Control & Mgmt Planes

Context

C0 has no automatic control and management planes. Cluster state is declared manually in a git repo and distributed to every node through a lightweight operator workflow: declare → validate → compile → commit (audit) → publish → nodes sync. The two planes will split conceptually in B1+ when a coordination server lands and push replaces poll. Both C0 and C1 share this manual foundation; C0 is the reference design, and C1 layers the mesh-specific additions on top.

The design must balance three forces:

Simple to build — small team, MVP ASAP.
Prod-ready for small pilots — 3-5 server nodes, 10-20 users, a handful of services, running a few weeks.
Manually manageable by a single operator during pilots.
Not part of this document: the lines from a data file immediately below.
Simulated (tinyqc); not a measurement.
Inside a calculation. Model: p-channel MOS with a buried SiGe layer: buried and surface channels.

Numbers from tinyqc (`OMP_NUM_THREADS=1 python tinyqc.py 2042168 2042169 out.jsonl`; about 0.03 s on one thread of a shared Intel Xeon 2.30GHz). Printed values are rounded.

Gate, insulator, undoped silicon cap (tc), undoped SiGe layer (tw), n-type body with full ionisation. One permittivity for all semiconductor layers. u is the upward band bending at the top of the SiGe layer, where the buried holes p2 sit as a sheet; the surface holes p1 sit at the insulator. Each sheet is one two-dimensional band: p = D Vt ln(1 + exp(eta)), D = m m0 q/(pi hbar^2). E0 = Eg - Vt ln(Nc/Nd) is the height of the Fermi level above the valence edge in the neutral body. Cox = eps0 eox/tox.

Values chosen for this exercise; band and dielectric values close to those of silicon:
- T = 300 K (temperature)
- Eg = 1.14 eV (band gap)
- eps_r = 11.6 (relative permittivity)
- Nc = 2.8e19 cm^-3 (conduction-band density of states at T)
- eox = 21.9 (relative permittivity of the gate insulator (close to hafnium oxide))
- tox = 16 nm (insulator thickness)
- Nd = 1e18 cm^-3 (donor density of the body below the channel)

This spec is also the boundary that the rest of C0 (agent internals, identity, forwarding) must meet, and it should evolve naturally into C1 Manual Mesh (cluster-flor layer added on top via FlorIO, same CA and enrollment reused unchanged), then into B1 Cloud Control (coordination server replaces the file-based source of truth), and beyond into a fully distributed control plane.

Design Highlights

Source of truth is a git repo of YAML files, hand-edited. No embedded DB. No CLI mutators that round-trip through YAML. Git diffs are the audit log; YAML comments explain intent.
The CLI does a handful of things: CA operations, identity / bundle issuance, validation, per-node compilation, safe apply. It never mutates source YAML. Smallest surface that still gives us safety.
SPIFFE identities from day one. Cluster has a root CA; principals get CSRs signed into X.509 certs whose SAN holds a SPIFFE URI (spiffe://<cluster>/<kind>/<name>). Peers verify by CA signature, not pinned cert. Only ca.crt lives in the repo — individual certs are delivered to their holders and stored locally. Real SPIFFE X.509-SVIDs, no extra cost.
Principals are uniform. Users, services, and nodes are principals with cluster-scoped identities. Roles attach to any principal. Users and services hold workload identities (end-to-end mTLS); nodes hold a separate control-plane identity used to reach the cluster's own infrastructure services (config-server, metrics). (C1 adds cluster vertices as a further, distinct principal kind — a mesh-transit identity that stays separate from the node identity.)
Access is fully derived in C0. With no multi-hop routing, who-reaches-what is determined by users.yaml + services.yaml + roles.yaml + groups.yaml + service location. No paths.yaml, no label allocation — the compiler walks the ACL matrix directly.
Restart-with-rollback, not SIGHUP (for C0). flor sync fetches the pre-compiled artifact from the config-server and restarts the agent; --commit-timeout auto-rolls-back if the operator doesn't confirm within the window. Full hot-reload is hard; but the agent should be built with swappable ACL tables from day one so that a near-term post-C0 ACL-only hot-reload (see Hot reload) can swap permission tables in place — that covers ~80% of day-to-day changes (add/remove user, change role membership) without dropping connections. Structural changes (new service, port change, identity rotation) still need a restart.
RBAC, not per-principal ACLs. Permissions attach to roles; principals get roles. Keeps the access control matrix smaller.
Atomic full-artifact state delivery, with a monotonic version stamp. Deltas are a later optimization; the version number is a zero-cost forward-compat anchor for them.
Operator-issued bundles, not user-initiated PRs. Users never need git write access or forge accounts. The operator is the only writer of cluster state.
Stable boundary = the compiled per-node artifact. C0 produces it from YAML; C1 adds a second artifact for the cluster-flor layer with the same envelope; B1 fetches it from a coordination server; distributed control plane later emits it by consensus. The agent consumes the same shape throughout.

Details

Specific design topics are placed in separate pages:

Evolution

The compiled per-node artifact is the stable public contract. What changes across milestones is who produces it and how it's distributed — never the shape the agent consumes.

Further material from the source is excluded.